Seems like a lot of ejections are more or less staged with the manager purposely getting tossed to make a point to his own players or else to deflect attention away from a player who is on the verge of getting tossed himself.

bucdaddy
10 years ago

While I admit one of the more entertaining things I’ve ever seen in person at a ballpark was an Earl Weaver tantrum over a balk call, I have to say that I never, ever go to a game thinking to myself, “It sure would be cool to see a manager get run today. I really hope one of them holds up the game for 10 minutes to argue a call that has no chance of getting overturned.”

“Something that has become part of the game, and the culture, of baseball could be on its way out.”

I really don’t think we’ll miss it one bit. In no other sport I can think of are coaches routinely allowed to charge onto the field, pitch or court and berate the officials at length, and it doesn’t hurt those sports at all. Baseball will get over it.

In any case, interesting work, Shane. Looking forward to parts 2 and 3.

Carl
10 years ago

I was surprised not to see Billy Martin who, like Sweet Lou Pinella, also had some major ejections and threw various items around the infield.

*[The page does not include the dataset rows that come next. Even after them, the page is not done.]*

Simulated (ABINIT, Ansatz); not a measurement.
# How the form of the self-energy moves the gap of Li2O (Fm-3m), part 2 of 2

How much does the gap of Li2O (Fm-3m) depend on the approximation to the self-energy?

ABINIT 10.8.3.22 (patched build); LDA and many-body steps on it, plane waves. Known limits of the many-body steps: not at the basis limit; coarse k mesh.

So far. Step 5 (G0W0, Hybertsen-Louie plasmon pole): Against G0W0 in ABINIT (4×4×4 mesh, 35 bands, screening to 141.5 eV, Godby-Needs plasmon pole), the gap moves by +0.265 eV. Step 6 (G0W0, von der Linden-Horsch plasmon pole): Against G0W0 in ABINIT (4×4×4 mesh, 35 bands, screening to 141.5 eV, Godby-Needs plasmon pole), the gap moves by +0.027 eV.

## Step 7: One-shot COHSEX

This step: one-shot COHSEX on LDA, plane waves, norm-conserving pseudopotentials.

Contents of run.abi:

Ted Williams was seldom ejected as he was so widely revered by the men in blue.

Paul G.
10 years ago

I’m not totally surprised that the Federal League had some issues with ejections. During some newspaper research I found a couple of articles about the umpiring quality of the FL and, according to the writers, it was quite poor. One incident that stuck with me is an incident where the batter threw his bat at the pitcher and charged the mound, yet no one was ejected. Yes, that’s the opposite extreme, but I suspect there was good reason for managers to get ornery.

John Fain
10 years ago

For at least part of the time Durocher managed, the manager could leave the dugout to argue a ball or strike call. While this would be an automatic ejection now it was just a needless delay of the game. It is surprising how relatively short games were back then with managers popping out of the dugout to argue a ball/strike call and making frequent visits to the mound. Part of it was due to the batters not stepping out of the box after every pitch for a practice swing or two.